First decide what is your strength.

The two main bottle necks I see in building a saas company are product and distribution.

By product I mean what are you solving. You can build anything under the sun. But does it really provide value is a tough question to answer. The best way to answer that question is to do sales.

Sales brings us to distribution. Distribution is basically another word for sales but there is more to it. Distribution also includes how will the user buy your product and how you will on-board the user.

Figuring out product and distribution applies to all kinds of saas products be it for enterprise or SMEs. Of course the methods of solving for each are drastically different.

When my brother and I started sumtracker we did not properly define what do we solve. We decided we solve inventory management for everyone. We didn’t pick any particular customer profile or problem area in inventory management. Because of this we suffered a lot. We kept on building features on customer requests and our product went haywire. Doing sales was very hard. We didn’t have any qualifying criteria for customers. On-boarding customers was a long and frustrating experience for us and probably for the customer too. There was no direction in our approach. It was like doing services but for very less money and carrying the weight of a complex codebase for no reason.

It became clear to us that we need to stop what we are doing.

We did stop and took a 5 months break. We decided to give sumtracker another shot and this time we chose a customer profile; consumer brand startups. But we were not really sure what is the exact product we should build in the area of inventory management. We went along with the pitch we had learned from our experiences so far; manage internal inventory movement data to maintain accurate inventory levels. After working with several clients we again felt that we are repeating the same mistakes. Our product problem statement was still not well defined. This time the answer was not to do more sales since we already had done some sales. We needed to do market research and learn more about what problems we had discovered so far and what products are available in the market to solve those problems. And find out all the products our customers or potential customers use.

It is best to do this kind research very extensively. We did find out many products and found out where we lagged in giving a closure to our problem statement. This time we defined our product as inventory and order fulfillment for online sellers. This changed everything for us. Now we know how to qualify our customer, anyone who sells online and needs to fulfil orders and manage inventory. It is easy for us and even the customer to figure out if they need sumtracker. Finding this was a long journey which involved; working with clients to find out what they need, studying what is already out there and designing an amazing product.

Defining your problem statement is essentially defining your target market and what problem you will solve. These 2 things make up what we call as the product and solves the first bottleneck in building a saas company. If you are a product guy and someone gives you a well defined problem statement you can start building the product. Building the right product will take time and is a journey rather than a single event. But what matters is you know in which direction to move.

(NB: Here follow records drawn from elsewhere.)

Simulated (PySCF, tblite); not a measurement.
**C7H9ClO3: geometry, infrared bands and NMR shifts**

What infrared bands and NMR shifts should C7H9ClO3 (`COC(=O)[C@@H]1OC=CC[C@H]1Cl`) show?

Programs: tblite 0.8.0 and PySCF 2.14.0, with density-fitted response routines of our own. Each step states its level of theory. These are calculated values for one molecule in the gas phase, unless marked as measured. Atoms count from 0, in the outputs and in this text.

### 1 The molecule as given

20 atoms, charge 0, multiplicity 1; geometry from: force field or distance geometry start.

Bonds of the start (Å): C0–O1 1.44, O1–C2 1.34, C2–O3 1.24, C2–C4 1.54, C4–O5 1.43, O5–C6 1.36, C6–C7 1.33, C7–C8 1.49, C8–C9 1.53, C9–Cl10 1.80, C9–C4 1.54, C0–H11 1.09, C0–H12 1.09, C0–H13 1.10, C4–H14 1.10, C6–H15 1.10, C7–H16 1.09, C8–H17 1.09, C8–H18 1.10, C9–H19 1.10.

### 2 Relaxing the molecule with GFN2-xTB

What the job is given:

A great product still needs distribution. Companies with good distribution and a bad product will survive but no company can survive without distribution. Setting up distribution is a chicken and egg problem. I thought of many different methods of distribution like outbound inside sales, lead generation via ads and app stores of big companies. Each method seemed to take up a lot of time and money. So we had to choose the method which suits us best given our skills and resources.

A note for new founders is that you should move to figuring out distribution when you are sure about the product definition. If you doubt that the problem statement or customer profile is not tested go back and clear that before proceeding.

My brother and I love to build products more than marketing. So we decided to go with the distribution method which gives us more time to work on the product and to make the onboarding DIY. We also don’t want to hire sales and marketing staff for now. The app store method is the best option considering this. Outbound sales is the most time consuming and expensive. Inbound lead generation on-boarding can be made DIY but it is expensive to run ads.

As I mentioned before distribution involves 3 things; sales, purchase and on-boarding. The app store method gets good marks on all 3 aspects. But a big tradeoff is that you have to work on your product a lot to make it DIY. This can be very expensive. So choose wisely based on your skills and resources.

The conclusion for us is that we are building sumtracker which is an inventory and order fulfilment software for online merchants and we will be launching our app on several app stores. The first one is the Shopify app store.